The Palestine Heirloom Seed Library

The Palestine Heirloom Seed Library was founded in 2014 and works to find and preserve ancient seed varieties and traditional farming practices. It works to preserve the area’s rare and precious seed varieties, and other aspects of the farming culture, before it is too late.

Vivien Sansour is the founder of The Palestine Heirloom Seed Library’ and the Traveling Kitchen project. Both initiatives aim to bring Palestinian seed heritage back to the dinner table.

The Library and associated El Beir Arts and Seeds symbolise the core belief that agriculture is truly comprised of both agri” (traditional farming practices) and culture” (the associated lifestyle/​livelihood traditions essential to a community’s identity).

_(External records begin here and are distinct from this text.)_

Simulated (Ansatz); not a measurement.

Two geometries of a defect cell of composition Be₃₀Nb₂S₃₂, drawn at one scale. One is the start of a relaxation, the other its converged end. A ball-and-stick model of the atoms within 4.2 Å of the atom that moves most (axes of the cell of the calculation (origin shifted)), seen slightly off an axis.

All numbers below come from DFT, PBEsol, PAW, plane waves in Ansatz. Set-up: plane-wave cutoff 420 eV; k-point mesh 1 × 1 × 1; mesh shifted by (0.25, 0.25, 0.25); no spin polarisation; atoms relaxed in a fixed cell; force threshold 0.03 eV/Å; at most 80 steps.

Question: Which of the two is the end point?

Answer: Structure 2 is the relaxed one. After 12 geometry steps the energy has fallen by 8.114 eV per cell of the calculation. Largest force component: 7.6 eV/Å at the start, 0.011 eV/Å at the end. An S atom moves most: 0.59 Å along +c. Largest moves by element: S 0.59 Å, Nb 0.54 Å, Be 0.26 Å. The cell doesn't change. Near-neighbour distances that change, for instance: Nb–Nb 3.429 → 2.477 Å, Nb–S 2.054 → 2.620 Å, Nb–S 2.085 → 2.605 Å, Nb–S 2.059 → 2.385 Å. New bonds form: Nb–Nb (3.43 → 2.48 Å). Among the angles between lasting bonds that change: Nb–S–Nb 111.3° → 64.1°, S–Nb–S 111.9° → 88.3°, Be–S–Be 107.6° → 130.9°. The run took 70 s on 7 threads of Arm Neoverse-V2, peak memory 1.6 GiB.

Vivien Sansour has spent the last five years searching for heirloom varieties to save and propagate not just as seed but as cultural stories as well. At the beginning of 2018, she launched a seed revival project to engage farmers in conservation, propagation, and dissemination activities that might result in the reintroduction of these varieties to the dinner tables. As a catalyst to bring the conversation forward, she also created the Traveling Kitchen, which comes apart and fits in her car where she has journeyed across the country to engage community members to become active in cultural preservation through food choices. Her work with seeds has been a vessel to bring forth a communal discussion about bio-culture and its role in autonomy.

Vivien was born in Palestine and grew up in Bethlehem. She does not live in one particular place as her work takes her to different communities around the world – from Palestine, California, North Carolina, Central America, the Caribbean, and the Hudson Valley.